Figure 1 shows the diagram of the proposed S4-SLAM system. Our SLAM system is composed of two functions: the odometry as the front-end and loop closure optimization as the back-end. In odometry the classic SLAM framework is improved and extended from the traditional single localization node into a new two-node structure including a localization node and a correction node, where the localization node outputs the location information at a high frequency and the correction node corrects the localization node at a lower frequency.

Fig. 1
figure 1

Block diagram of the S4-SLAM system

Considering the trade-off between real-time performance and localization accuracy, a coarse-to-fine scan matching method is used by combining the Super4PCS algorithm with the ICP algorithm in the localization node. In view of shortcomings of the Super4PCS algorithm, a filter is proposed to roughly filter out the ground and the dynamic objects, and a heuristic iterative strategy based on the overlap rate evaluation is introduced to select the four coplanar points. All these improvements can accelerate the matching speed of the original Super4PCS algorithm. After that, the standard ICP matching method is used in fine matching. Since the coarse matching step can provide a good initial value for ICP, an accurate pose estimation between frames could be calculated quickly with less ICP iterations after down-sampling. Moreover, because motion drifts and noises are inevitable in the matching of two adjacent frames, it is necessary to correct the odometry periodically to ensure the localization accuracy. In the correction node a fixed-size dynamic voxel grid local sub-map is built and the odometry is corrected by matching the current key-frame with the sub-map. In the loop closure function our system introduces a location-based loop detection approach and verifies the loops with the overlap rate to reduce the probability of false positives. The trajectory output node integrates the pose message of the odometry function and the loop closure function, and finally outputs the pose message of the vehicle.

4 Data preprocessing

LIDAR devices acquires laser points by rotating laser rays. During scanning, the point cloud acquired from a scan would have motion distortion due to the motion of the vehicle, so a data preprocessing step should be carried out to eliminate it in advance before registration.

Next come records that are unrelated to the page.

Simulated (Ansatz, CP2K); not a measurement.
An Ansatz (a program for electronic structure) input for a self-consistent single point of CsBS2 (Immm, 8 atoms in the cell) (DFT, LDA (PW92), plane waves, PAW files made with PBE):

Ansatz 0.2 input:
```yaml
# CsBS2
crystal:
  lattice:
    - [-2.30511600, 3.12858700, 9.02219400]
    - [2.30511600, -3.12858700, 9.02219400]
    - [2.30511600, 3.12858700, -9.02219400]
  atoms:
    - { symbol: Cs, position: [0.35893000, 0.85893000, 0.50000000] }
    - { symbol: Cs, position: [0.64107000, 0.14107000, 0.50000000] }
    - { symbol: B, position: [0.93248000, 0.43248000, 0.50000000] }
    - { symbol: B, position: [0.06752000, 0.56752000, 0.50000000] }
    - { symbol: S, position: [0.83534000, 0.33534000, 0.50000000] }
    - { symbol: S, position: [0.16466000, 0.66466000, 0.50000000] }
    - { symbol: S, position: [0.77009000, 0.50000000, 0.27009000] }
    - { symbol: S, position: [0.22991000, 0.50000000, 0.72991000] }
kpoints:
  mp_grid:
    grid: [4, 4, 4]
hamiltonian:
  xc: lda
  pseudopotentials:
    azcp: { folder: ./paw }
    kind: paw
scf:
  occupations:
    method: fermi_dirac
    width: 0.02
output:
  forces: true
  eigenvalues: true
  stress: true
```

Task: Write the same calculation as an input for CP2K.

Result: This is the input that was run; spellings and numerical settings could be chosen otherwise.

In this paper, coordination frames and symbols are defined as follows. The LIDAR coordinate system is expressed as {L} with the origin located at the geometric center of the LIDAR, and the x-axis pointing to the forward, the y-axis pointing left, the z-axis is pointing upward. The world coordinate system {W} is set to coincide with {L} at the initial position for convenience. Let k be the k-th scan of the LIDAR, Pk is the point cloud obtained from the kth scan, \( \tilde{P}_{k} \) is the point cloud obtained after removing the ground and the dynamic objects of Pk, and \( \hat{P}_{k} \) is the point cloud obtained after downsampling of \( \tilde{P}_{k} \). A point i,\( i \in P_{k} \) is denoted as \( X_{(k,i)}^{L} \) in {L}, and \( X_{(k,i)}^{W} \) in {W}, where the right uppercase superscription to indicate the coordinate systems.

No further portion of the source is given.